It was to cover bilateral relations, challenges to democracy and governance, regional security issues, trade and economics, and New Zealand, Australia and the South Pacific.
But the sub-theme was New Zealand and China.
Many of the US think tankers — some of whom had close links to the Trump Administration — clearly believed that New Zealand was too close to China.
There was little recognition — at least in the opening part of the conference — from US participants that the strategic partnership between New Zealand and the United States has been strengthened.
In the early 2000s, New Zealand and the United States began the decade-long process to rebuild a relationship which fractured over the 1980s ANZUS breakdown.
What was clear was that attitudes towards China had hardened in Washington.
Not simply in the political camp but also within business.
The resultant news coverage was hawkish.
The CSIS report — expected out in the next week or so — may surface some of those US attitudes.
But here is the balancing problem. New Zealand is a trading nation.
The US has never been that concerned about New Zealand's good diplomatic relations with China to offer this country a counter-balancing bilateral free trade deal.
At least not the kind it forged with Panama, Jordan and Colombia to keep those nations in its camp.
There's never been a US bilateral deal on offer like the ground-breaking agreement with China that we signed in 2008, although the TPP — which the US and NZ originally spearheaded — would have substituted.
But both Donald Trump and Hillary Clinton pulled away from it during the 2016 presidential election campaign.
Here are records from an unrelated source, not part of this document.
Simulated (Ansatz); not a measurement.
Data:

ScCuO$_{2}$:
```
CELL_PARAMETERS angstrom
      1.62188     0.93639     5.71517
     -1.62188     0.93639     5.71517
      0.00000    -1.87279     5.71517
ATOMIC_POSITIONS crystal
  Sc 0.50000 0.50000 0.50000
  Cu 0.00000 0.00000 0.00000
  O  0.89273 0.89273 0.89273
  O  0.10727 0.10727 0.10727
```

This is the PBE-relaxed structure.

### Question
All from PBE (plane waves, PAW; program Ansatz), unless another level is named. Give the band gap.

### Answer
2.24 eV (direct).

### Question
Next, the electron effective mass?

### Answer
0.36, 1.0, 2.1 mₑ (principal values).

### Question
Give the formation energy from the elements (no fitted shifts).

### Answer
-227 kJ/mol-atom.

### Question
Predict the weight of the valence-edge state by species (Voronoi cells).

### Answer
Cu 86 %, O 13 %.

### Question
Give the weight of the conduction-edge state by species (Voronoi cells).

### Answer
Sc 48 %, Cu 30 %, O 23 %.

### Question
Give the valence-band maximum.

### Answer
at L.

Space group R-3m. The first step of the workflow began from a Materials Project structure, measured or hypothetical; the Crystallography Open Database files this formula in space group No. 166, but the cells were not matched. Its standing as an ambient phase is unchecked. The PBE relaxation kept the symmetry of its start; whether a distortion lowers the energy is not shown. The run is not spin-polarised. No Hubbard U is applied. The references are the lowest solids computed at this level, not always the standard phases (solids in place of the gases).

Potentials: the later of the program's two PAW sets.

Trade insiders joke that the US President's ego is such that renaming the CPTPP the Trump Pacific Agreement might just result in getting the US to join and result in a long-talked about Asia-Pacific deal.
Trump certainly flirted with the prospect but quickly pulled back.
What we do know is that under the Trump Administration there's been a tendency to talk up the bluster when it comes to trade.
But pragmatism does ultimately come into play as proven by the rescoped NAFTA deal which was not the one-way (America First) bet that the President earlier promised.
The US Midterm elections resulted in a predictable outcome. The Democrats now control Congress.
This gives them sufficient clout to stall the Trump agenda when it comes to major legislation including his policies on taxes, immigration, regulations, health care or trade.
If the US economic boom continues, that could be waited through.
But if it results in paralysis — or even worse, government shutdowns over the budget or debt-ceiling issues — there would be a rub off.
Trump and President Xi Jinping will meet again at the G20 summit but there is no sign that either side will reduce their punitive tariffs.
The US continues to see China as a strategic competitor and a direct threat to other liberal democracies.
It wants New Zealand to take a more forward-learning stance.
New Zealand wants the US to support multilateral institutions.
As a trade dependent nation this country simply wants free trade.